Identity and access management

This article examines design considerations and recommendations for identity and access management. It focuses on the deployment of a cloud-scale analytics platform on Microsoft Azure. Since cloud-scale analytics is a mission-critical element, the guidance on the Azure landing zone design areas should also be included in your design.

This article builds on considerations and recommendations about Azure landing zones. For more information, see Identity and access management.

Data landing zone design

Cloud-scale analytics supports an access control model using Microsoft Entra identities. The model uses both Azure role-based access control (Azure RBAC) and access control lists (ACLs).

Review the Azure administration and management activities your teams perform. Consider your cloud-scale analytics on Azure. Determine the best possible distribution of responsibilities within your organization.

Role assignments

In order to develop, deliver, and serve data products autonomously within the data platform, data application teams require few access rights within the Azure environment. Before going through the respective RBAC requirements, it must be highlighted that different access models should be used for the development and higher environments. Also, security groups should be used wherever possible to reduce the number of role assignments and to simplify the management and review process of RBAC rights. This is critical, due to the limited number of role assignments that can be created per subscription.
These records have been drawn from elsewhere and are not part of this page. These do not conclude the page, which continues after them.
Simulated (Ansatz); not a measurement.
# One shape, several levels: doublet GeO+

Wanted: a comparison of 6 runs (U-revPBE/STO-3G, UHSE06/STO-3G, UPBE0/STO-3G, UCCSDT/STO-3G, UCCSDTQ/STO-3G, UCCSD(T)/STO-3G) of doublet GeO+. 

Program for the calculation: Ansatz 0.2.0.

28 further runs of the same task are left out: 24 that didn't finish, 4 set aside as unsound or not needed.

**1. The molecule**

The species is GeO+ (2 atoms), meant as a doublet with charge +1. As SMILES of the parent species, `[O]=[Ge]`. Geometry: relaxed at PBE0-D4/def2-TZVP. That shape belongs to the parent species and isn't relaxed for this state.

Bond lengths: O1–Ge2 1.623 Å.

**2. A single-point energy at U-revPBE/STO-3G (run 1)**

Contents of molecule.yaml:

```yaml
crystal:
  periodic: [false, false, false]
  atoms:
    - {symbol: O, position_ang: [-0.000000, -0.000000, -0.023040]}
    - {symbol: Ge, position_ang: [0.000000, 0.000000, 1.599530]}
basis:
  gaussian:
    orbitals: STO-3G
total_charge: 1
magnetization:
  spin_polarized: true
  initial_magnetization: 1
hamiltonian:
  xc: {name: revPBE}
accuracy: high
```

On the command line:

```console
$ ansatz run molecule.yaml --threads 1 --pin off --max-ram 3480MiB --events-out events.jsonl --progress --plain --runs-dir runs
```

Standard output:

The development environment should be allowed to be accessed by the development team and their respective user identities to enable them to iterate more quickly, learn about certain capabilities within Azure services and troubleshoot issues effectively. Access to a development environment will help when developing or enhancing the infrastructure as code (IaC) and other code artifacts. Once an implementation within the development environment works as expected, it can be rolled out continuously to the higher environments. Higher environments, such as test and prod, should be locked off for the data application team. Only a service principal should have access to these environments and therefore all deployments must be executed through the service principal identity by using CI/CD pipelines. To summarize, in the development environment access rights should be provided to a service principal AND user identities and in higher environments access rights should only be provided to a service principal identity.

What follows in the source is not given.